Policymaking cannot be divorced from nature’s risks

As large swathes of the global population have become wealthier and more comfortable, we have moved into cities, outsourced the production of our food and resources and, many believe, decoupled ourselves from nature.

But as cracks continue to appear in natural systems and the critically important services they provide become increasingly threatened, it is becoming obvious to us all that we are placing our economies and societies at unnecessary and significant risk, often in complex ways that we do not fully understand.

New tools help us understand the natural world better than ever before 

Alexander von Humboldt, the 19th-century naturalist and explorer, is widely credited as being among the first formally to recognise the individual elements of nature as parts within a global ecosystem.

The natural world is so complex and interconnected, however, that even now, 150 years later, scientists are still only beginning to discover the mechanics of natural systems that fundamentally underpin the health of our economies and the success of our societies.

The good news is that we now have the tools to understand our dependence on the natural world in ways that would be inconceivable to von Humboldt and we’re putting them to use. The challenge is to integrate this knowledge into the decisions taken by businesses, financial institutions and governments, but we’re beginning to see some progress.

Many organisations already recognise that, understood in the context of the larger system, we can gain valuable insights, which influence the decisions we make. We’ve all read stories about rampant deforestation in tropical rain forests for example, but these stories can seem distant and unconnected to our lives. Exploring the effect that tropical deforestation can have on water cycles and connecting this to global agricultural productivity can help us to identify threats and opportunities.

Socioeconomic risks cannot be considered separately from natural risks

At a recent United Nations meeting, research was presented which warned that continued large-scale deforestation in any of the three major tropical forest zones of the world – Africa’s Congo basin, southeast Asia and the Amazon – could disrupt the movement of water in the atmosphere, causing major shifts in precipitation, which could lead to drought in key agricultural areas in China, India and the American midwest.

Droughts, rising food prices and unemployment, aside from the obvious economic consequences, are also harbingers of social unrest, riots, mass migrations and extremism.

Governments have their own set of policy priorities and for many the conservation of forests in other nations will rank low on the list. Nationalist economic and development policies though, however brilliant, won’t hold much water if the rains stop. If we can understand the effects on the larger natural system, we give ourselves opportunities to avoid significant risks, and identify opportunities for efficiency, resilience and innovation.

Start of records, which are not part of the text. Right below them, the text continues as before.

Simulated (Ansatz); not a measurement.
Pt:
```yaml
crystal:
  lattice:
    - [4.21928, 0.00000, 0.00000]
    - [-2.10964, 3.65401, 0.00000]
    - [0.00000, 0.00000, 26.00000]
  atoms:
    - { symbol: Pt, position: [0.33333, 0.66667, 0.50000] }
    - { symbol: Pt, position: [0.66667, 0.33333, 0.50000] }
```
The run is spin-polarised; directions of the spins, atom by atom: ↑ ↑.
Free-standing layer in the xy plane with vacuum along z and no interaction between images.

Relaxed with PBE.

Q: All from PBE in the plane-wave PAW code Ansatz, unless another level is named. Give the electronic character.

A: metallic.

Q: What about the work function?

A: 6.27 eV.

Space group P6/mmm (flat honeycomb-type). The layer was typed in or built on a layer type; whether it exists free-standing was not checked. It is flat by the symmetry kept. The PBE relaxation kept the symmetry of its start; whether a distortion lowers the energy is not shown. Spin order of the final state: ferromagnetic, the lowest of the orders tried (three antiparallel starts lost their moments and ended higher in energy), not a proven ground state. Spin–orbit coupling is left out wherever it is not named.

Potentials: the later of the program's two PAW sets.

While Amazonian deforestation threatens global agriculture, an understanding of local agro-ecological ecosystems can boost agricultural productivity and efficiency, while reducing costs and generating cost-free societal and environmental co-benefits.

Although we have traditionally addressed issues in isolation, with independent policies to address energy, water, poverty, biodiversity, job creation, forests, malnutrition and so on, an attempt to tackle economic, environmental or societal challenges, without understanding the ways in which they interplay and connect with one another, is to tackle the most critical challenges of our time with both hands tied behind our backs.